Anyone and everyone ever involved with Sekope Kepu has been asked what it is which makes him special in the lead up to his 100th Test.
Wallabies coach Michael Cheika labelled him the most loved player in the team, fellow prop Allan Alaalatoa spoke in awe about picking his rugby brain and captain Michael Hooper highlighted his presence within this group.
But it took a fellow Kiwi in Waratahs coach Daryl Gibson to best describe the veteran prop.
“To use a New Zealand term, he has that 'mana'," Gibson said.
"'Mana' is a spirit but also a respect, and he has earned that through his longevity, and his toughness, but also for his genuine caring for his teammates.
"In the Polynesian culture, it is a very hierarchal tradition and it’s done on age and he has obviously taken that responsibility at the Waratahs.
“He is leader amongst the Polynesian boys definitely at NSW, and I’d imagine it'd be the same in the Wallabies environment as well.
“He is a guy who shows genuine caring.
“And that’s one aspect. But the other aspect is the team values around what it means to be a good team, and of course, a good rugby player.
“It is a real credit to him. To play 100 games for your country, that means something.
"You don’t fluke that."
Kepu will be just the ninth Australian to play 100 Tests if and when Cheika calls his name in the second half on Saturday.
He will also be the very first prop to raise the bat.
Having played the majority of his rugby as Australia's starting tighthead speaks to his extraordinary longevity.
"The way that he plays, he is a dynamic prop. You’ve all seen some of his tries that he’s produced in his time," Hooper said.
"And then the way he goes about his scrummaging.
"It’s something that he wants to continue, I know still do this day he’s continuing to improve and wanting to improve, he’s a really competitor when he’s out there and I’m excited to see him out there tomorrow doing what he does.
"He’s had some very memorable performances in these type of games.
"We’re all pumped."
Just over three years ago, when Alaalatoa was first called into Wallabies camp, he was in awe of Kepu.
He's now arguably the leading candidate to be his long term successor as Australia's go to tighthead and the 24-year-old credits his rapid growth to the soon to be centurion.

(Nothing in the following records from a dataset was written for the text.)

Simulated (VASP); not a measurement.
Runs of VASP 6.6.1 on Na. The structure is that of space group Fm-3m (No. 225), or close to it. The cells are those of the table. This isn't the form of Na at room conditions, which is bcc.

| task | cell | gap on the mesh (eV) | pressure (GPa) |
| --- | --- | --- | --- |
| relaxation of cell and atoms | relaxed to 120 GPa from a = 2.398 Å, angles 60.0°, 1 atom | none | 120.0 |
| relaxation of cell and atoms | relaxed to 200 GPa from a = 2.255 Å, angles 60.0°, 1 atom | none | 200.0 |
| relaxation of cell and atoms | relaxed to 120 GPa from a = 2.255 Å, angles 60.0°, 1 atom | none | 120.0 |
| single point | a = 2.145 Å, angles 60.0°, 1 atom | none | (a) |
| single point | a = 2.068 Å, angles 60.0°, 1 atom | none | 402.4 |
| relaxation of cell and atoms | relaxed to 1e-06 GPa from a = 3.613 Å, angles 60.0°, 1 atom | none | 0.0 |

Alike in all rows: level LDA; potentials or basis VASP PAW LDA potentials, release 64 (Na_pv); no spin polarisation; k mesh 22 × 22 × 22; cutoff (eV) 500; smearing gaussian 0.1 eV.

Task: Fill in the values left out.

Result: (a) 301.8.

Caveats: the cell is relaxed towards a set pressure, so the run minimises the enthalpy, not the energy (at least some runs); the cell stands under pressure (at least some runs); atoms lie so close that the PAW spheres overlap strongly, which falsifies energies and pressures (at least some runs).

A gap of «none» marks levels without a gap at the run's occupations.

"I know when I first came into the environment I really just wanted to pick his brains because he's been around in my position for a long while," Alaalatoa said.
"He's coming up to his 100th Test this weekend and that's testament to the hard work and sacrifice he's made to get here.
"I hope I still a few opportunities to pick that brain of his.
"He's a very wise man on and off the field."
Kepu is as wise as he is revered.
He is far from a man of many words but when he speaks, his teammates listen.
There is a great sense of pride among all Wallabies when touching on his achievement this week.
He embodies what the Wallabies are striving to establish as their identity.
"We have a strong identity inside the team and it's been growing more and more," coach Michael Cheika said.
"We want to build it not just for this generation of players but the next and leave that legacy for them and I think Keps is a guy who lives that code better than anyone in the team.
"He's loved by every player in the team.
"He's got some crazy ability and I'm very proud to be associated with someone like that for his 100th cap, firstly as a person and secondly as a player."
The Wallabies face the All Blacks in Yokohama on Saturday, kicking off at 5pm AEDT, broadcast LIVE on FOX SPORTS, Channel Ten and RUGBY.com.au radio.